February 12, 2009|Associated Press

CAPE CANAVERAL, FLA. — Two communications satellites collided in the first-ever crash of its kind in orbit, shooting out a pair of massive debris clouds and posing a slight risk to the International Space Station.

NASA said it would take weeks to determine the full magnitude of the collision, which occurred Tuesday nearly 500 miles above Siberia.

"We knew this was going to happen eventually," said Mark Matney, an orbital debris scientist at Johnson Space Center in Houston.

NASA believes any risk to the space station and its three astronauts is low. The station orbits about 270 miles below the collision course. There also should be no danger for the space shuttle set to launch Feb. 22 with seven astronauts, officials said, but that will be reevaluated.

The collision involved an Iridium commercial satellite launched in 1997 and a Russian satellite launched in 1993 and believed to be nonfunctioning. The Russian satellite was out of control, Matney said.

The Iridium craft weighed 1,235 pounds, and the Russian craft nearly a ton.

No one has any idea yet how many pieces were generated or how big they might be.

"Right now, they're definitely counting dozens," Matney said. "I would suspect that they'll be counting hundreds when the counting is done."

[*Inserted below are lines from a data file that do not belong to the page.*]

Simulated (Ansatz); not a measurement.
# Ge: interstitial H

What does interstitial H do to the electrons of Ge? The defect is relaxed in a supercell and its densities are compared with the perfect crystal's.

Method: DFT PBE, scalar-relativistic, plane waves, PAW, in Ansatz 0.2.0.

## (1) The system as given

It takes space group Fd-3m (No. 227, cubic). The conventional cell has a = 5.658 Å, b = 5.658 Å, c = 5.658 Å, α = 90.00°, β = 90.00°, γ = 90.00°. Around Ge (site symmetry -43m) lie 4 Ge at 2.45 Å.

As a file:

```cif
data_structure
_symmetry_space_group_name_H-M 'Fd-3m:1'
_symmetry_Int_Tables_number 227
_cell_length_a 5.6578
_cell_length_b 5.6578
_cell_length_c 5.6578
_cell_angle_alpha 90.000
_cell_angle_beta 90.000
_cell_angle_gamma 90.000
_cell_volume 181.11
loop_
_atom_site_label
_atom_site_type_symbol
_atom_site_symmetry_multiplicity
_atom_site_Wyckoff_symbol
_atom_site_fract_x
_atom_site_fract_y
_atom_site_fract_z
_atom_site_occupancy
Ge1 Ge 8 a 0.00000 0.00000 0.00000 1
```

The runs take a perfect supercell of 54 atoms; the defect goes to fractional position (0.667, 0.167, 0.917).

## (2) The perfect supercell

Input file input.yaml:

As for tiny pieces, the count probably will be in the thousands, he said.

Nicholas Johnson, an orbital debris expert at the Johnson Space Center, said the risk of damage is greater for the Hubble Space Telescope and Earth-observing satellites, which are in higher orbit and nearer the debris field.

The incident was the first high-speed collision between two intact spacecraft, NASA said.